People who at first glance seem to be carrying on animated conversations with themselves, complete with bows and gestures and sometimes so loudly they annoy anyone near them, are a common sight nationwide. Of course, they are not conversing with imaginary listeners. As most of us know because we are among them, they are talking to real people, a colleague or business associate, a family member, friend or lover, on one of the now ubiquitous mobile telephones that have transformed the whens, wheres and hows of interpersonal communications for much of the world.

Some commentators express surprise that the Japanese, not known for expressing their opinions publicly, should have embraced the tiny phones so wholeheartedly. They may be overlooking the greater anonymity that mobile phones provide, since one of their conveniences — as well as potential dangers — is that they can be used surreptitiously, away from prying eyes and ears.

There can no longer be any doubt about their increasing acceptance. As of the end of March, subscribers to mobile-phone services — for cellular phones, personal handy-phone systems and special car phones — totaled 56.72 million, for the first time outnumbering the 55.66 million subscribers to established fixed-line phone services.

In the more than one century since the conventional telephone was introduced here, the instrument has played a major role in unifying the country. In the days when private ownership of one of the coveted instruments was still a mark of social distinction, it would have seemed inconceivable that palm-sized mobile phones would become so common that they are catching up with umbrellas as the most frequently forgotten items on public transportation. Even more surprising may be the fact that, as prices fall and more advanced models proliferate, few people take the trouble to reclaim the phones they left behind.

The world has changed a great deal since 1876, when the Scottish-born American inventor Alexander Graham Bell became the first person to speak on a telephone line, uttering the immortal words to his assistant in another room “Mr. Watson, come here, I need you” into the transmitter he had devised. Bell, who lived until 1922, originally envisioned his invention as an instrument to aid the hearing-impaired. At the time of his death, of course, it was already in wide use by the general public, although central switchboards were necessary for routing calls and operator assistance was needed for many services.

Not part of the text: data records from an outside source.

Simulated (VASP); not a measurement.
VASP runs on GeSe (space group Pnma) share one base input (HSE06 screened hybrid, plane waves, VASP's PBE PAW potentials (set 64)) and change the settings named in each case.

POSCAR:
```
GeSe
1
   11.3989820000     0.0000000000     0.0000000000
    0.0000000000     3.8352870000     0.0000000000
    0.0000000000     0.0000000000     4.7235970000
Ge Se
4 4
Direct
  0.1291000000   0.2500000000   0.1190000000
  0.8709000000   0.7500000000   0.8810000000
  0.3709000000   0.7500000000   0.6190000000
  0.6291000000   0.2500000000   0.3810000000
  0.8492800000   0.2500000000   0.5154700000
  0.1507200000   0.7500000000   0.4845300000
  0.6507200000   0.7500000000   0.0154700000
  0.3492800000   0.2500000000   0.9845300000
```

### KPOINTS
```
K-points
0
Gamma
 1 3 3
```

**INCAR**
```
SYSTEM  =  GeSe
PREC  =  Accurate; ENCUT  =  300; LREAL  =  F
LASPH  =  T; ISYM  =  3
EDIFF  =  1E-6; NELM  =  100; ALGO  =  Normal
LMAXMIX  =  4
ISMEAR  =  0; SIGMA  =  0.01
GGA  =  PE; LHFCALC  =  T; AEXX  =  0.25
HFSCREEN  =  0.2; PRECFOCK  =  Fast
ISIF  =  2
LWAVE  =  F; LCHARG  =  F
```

In those days, there may also have been general agreement on the need for basic standards of telephone courtesy. While it is impossible to turn back the clock, contemporary convenience is no excuse for today’s mobile-phone users to show little concern for other members of the public. Unfortunately, it seems to take more than appeals to conscience to ensure mobile-phone manners. The ban on use of the phones by drivers of moving vehicles has proved effective in reducing traffic accidents that were sometimes fatal. And there is wide compliance with requests to switch off the devices at theaters and concerts, so as not to disturb performers and other members of the audience.

The level of the public manners currently on display in Japan’s urban train and subway stations and on crowded transportation, however, is not high. So it should come as no surprise that East Japan Railway Co. is having difficulty implementing its new campaign to ban the use of mobile phones during rush hours. Previously it merely asked riders to switch off the phones, and that policy continues during off-peak hours. During rush hours, however, the company is telling passengers — politely, to be sure — to turn off their phones because they can interfere with the working of heart pacemakers. Yet the announcements are being widely ignored.

Experts say that a pacemaker can malfunction if it comes within 22 cm of a cell phone. Some mobile-phone owners do not seem to care, considering the ban an infringement of a basic right and arguing that there is no point to carrying a mobile phone if it cannot be used. The problem, and others like it, will only get worse as the number of subscribers using new models of the phones to access the Internet grows. One of these services is having temporary difficulties now, but industry analysts expect the total number of users accessing the Internet through mobile phones to soar to more than 48 million by 2003. In that event, common-sense telephone manners may have to be spelled out by law.